Bag on his back and suitcase in tow, Khider Ahmad stands at the Arbil airport

Bag on his back and suitcase in tow, Khider Ahmad stands at the Arbil airport eagerly awaiting his flight out of Iraqi Kurdistan to leave while he still can.

Baghdad has suspended all international flights to and from Iraqi Kurdistan from Friday in retaliation for this week's referendum at which 92.7 percent voted for independence.

"I was supposed to travel next week but I changed my flight to today because, as everyone expects, all the flights next week will be cancelled," says Ahmad, a logistics coordinator for an international NGO.

"I am trying to avoid being stuck" here, adds the tall South Sudanese national with a hennaed beard, who has spent two years in Iraqi Kurdistan.

A large number of foreigners left the autonomous region on Thursday after the Iraqi government decided to suspend flights to and from the airports in Arbil and the region's second-largest city Sulaimaniyah.

The measure came after Monday's independence referendum, which delivered a resounding 92.7 percent "yes", but which Baghdad has declared illegal.

Arbil airport director Talar Faiq Saleh said she hoped the flight suspension would not last long.

"We have an international community here, so this is not going to be only against Kurdish people," said the head of the airport, which was festooned with Kurdish flags.

Foreigners -- and even a few Kurds -- checked in their luggage with foreign airlines for flights out of Arbil on Thursday, not knowing how long the ban would last.

- Unrecognised visas -

Zenat Drown, an American humanitarian worker of Afghan origin, was leaving with her two young sons after three years living in Iraqi Kurdistan.

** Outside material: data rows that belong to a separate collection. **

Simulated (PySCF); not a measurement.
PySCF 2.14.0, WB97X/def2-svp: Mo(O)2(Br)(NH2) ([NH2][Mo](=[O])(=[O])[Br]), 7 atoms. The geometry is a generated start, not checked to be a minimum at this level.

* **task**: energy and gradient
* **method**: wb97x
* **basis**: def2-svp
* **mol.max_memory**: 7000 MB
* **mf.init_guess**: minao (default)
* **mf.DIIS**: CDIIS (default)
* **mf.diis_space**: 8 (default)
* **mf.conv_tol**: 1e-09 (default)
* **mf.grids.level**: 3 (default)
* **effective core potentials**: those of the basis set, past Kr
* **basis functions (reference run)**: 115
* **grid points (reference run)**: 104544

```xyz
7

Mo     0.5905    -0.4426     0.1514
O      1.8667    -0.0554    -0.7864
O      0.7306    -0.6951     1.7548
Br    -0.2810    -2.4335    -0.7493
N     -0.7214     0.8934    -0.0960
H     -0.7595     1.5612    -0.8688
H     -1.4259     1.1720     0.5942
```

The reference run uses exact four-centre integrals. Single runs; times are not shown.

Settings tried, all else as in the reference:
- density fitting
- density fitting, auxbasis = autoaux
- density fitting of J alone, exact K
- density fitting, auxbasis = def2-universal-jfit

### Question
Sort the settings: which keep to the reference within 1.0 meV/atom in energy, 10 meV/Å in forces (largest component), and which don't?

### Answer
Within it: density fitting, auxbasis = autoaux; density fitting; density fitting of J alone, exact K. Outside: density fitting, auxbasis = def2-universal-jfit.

"We are leaving due to the referendum. I mean, shutting down the airport and all of that," said Drown, the founder of an organisation working with the victims of the Islamic State group.

Drown and her children would head back to the United States and remain there until the situation calmed down, she said, clutching her family's passports and tickets.

On Wednesday, Iraqi lawmakers passed a resolution calling on Iraqi premier to "take all necessary measures to maintain Iraq's unity" including by deploying security forces to disputed areas.

There are no boots on the ground yet, but it's the fear of remaining stranded in the Kurdish region that has pushed foreigners to leave.

Baghdad does not recognise passport visas issued by the regional Kurdish authorities, and foreigners cannot travel elsewhere in Iraq on them.

With flights from the Arbil and Sulaimaniyah airports set to be suspended, researchers, aid workers, journalists and construction workers without a federal visa have packed their bags.

The French consulate has called on all nationals without a visa from the federal government to leave before Friday.

Not far off, a group of young Indian workers sat near their suitcases.

One of them, a 32-year-old electrician, said his employer had told him he should leave in case the situation worsened and he no longer could.

The young Indian had not returned home for a year, he said, and so he was delighted.